This Saturday Seminar explores successes and challenges in implementing the Individuals with Disabilities Education Act.
The Individuals with Disabilities Education Act (IDEA) requires that youth with disabilities receive a fair and appropriate public education. The Act provides specific protections for these youth, such as the right to “a public education that meets their needs.”
Prior to IDEA’s passage in 1975, states and municipalities did not have any specific federal requirements for the education of youth with disabilities. Since 1975, the IDEA has grown and now provides special education services to 14 percent of public school students.
A key service provided by the IDEA is student evaluations conducted by “trained and knowledgeable” assessors. Based on these assessments, students deemed eligible are given individualized education plans to fulfill their specific needs. In order to qualify for services, students must fall within one of the 13 covered categories of disabilities.
Although the IDEA has made many improvements since its inception in 1975, some argue that the Act could do more to improve student outcomes. This week’s Saturday Seminar focuses on the achievements, as well as the shortcomings, of the IDEA.
“Unfortunately, special education identification, discipline, services, and placement are too often influenced by race.” In an article for the Touro Law Review, disability rights attorney Dustin Rynders argues for educators and policymakers to develop greater awareness of implicit biases in addressing the disproportionately high representation of African Americans in special education. He asserts that despite IDEA’s procedural safeguards for referrals of students to special education, as well as the U.S. Department of Education’s “Equity in IDEA” rules, implicit biases can still influence such referrals and miscategorize African American students.

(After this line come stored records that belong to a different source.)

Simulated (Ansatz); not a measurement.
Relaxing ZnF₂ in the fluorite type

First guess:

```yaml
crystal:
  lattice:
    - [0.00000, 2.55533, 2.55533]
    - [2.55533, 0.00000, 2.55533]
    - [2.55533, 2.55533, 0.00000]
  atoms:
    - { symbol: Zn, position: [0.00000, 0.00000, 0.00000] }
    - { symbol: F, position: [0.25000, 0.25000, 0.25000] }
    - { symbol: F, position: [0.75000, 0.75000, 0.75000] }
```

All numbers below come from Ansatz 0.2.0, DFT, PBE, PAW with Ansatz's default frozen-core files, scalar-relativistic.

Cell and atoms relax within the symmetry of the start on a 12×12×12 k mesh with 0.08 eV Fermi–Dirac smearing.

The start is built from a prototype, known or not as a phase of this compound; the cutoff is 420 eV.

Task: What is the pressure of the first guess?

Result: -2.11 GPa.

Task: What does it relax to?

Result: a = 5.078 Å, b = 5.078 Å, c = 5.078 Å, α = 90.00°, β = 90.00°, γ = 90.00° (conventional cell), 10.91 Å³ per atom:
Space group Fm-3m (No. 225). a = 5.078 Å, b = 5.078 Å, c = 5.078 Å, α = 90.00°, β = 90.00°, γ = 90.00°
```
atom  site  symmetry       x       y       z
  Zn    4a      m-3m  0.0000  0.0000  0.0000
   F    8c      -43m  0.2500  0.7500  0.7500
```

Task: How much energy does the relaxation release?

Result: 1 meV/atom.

Writing for Temple Law Review, attorney Kevin Golembiewski asserts that narrow judicial interpretations of the IDEA have rendered the legislation a “lost opportunity” to help students with mental health disabilities at school. According to Golembiewski, the potential to assist students with mental health disabilities through the IDEA hinges on the meaning of “educational,” since the statute protects only students with disabilities that affect “educational” performance and requires only that those students be afforded “educational” benefits. Because courts have routinely interpreted “educational” to mean “academic,” students with mental health disabilities who make academic progress but struggle with interpersonal relationships, community settings, and behavior regulation have no recourse under the IDEA. Golembiewski urges a new interpretation so that students with mental health disabilities may benefit from the Education Department’s substantial IDEA funding.
In an upcoming issue of the American University Journal of Gender, Social Policy & the Law, Margaret Dalton of the University of San Diego School of Law argues that the lack of specificity of IDEA provisions makes them ineffective in practice. Dalton examines the impact of the current, defanged IDEA standards on students, and suggests improvements for when Congress reauthorizes the law.
Imagining the world without the Americans with Disabilities Act and IDEA “is to envision continued segregation and marginalization, where human separation based on physical or mental difference alone is tolerated,” wrote Peter Blanck of Syracuse University. In a recent essay, Blanck argues that Americans are better off because of the laws—but, because the laws are sweeping and aspirational, it will take generations to to fulfill their goals.
In a recent paper from the College and Career Readiness and Success Center, Jenna Tomasello and Betsy Brand argue that states can strategically implement the Every Student Succeeds Act (ESSA) and the Individuals with Disabilities Education Act (IDEA) to improve college and career readiness for students with disabilities. They explain that the ESSA “provides states with flexibility over the design of their educational systems” and the IDEA “provides protections for students with disabilities.” They argue that states can begin “using and aligning the ESSA and the IDEA to improve services to students with disabilities.” For example, states can combine the ESSA dual-enrollment class support with the IDEA support for students with disabilities between 18 to 21 years old to help students with disabilities “engage with their peers and earn college credit before they leave the more supportive K-12 system.”
The Saturday Seminar is a weekly feature that aims to put into written form the kind of content that would be conveyed in a live seminar involving regulatory experts. Each week, The Regulatory Review publishes a brief overview of a selected regulatory topic and then distills recent research and scholarly writing on that topic.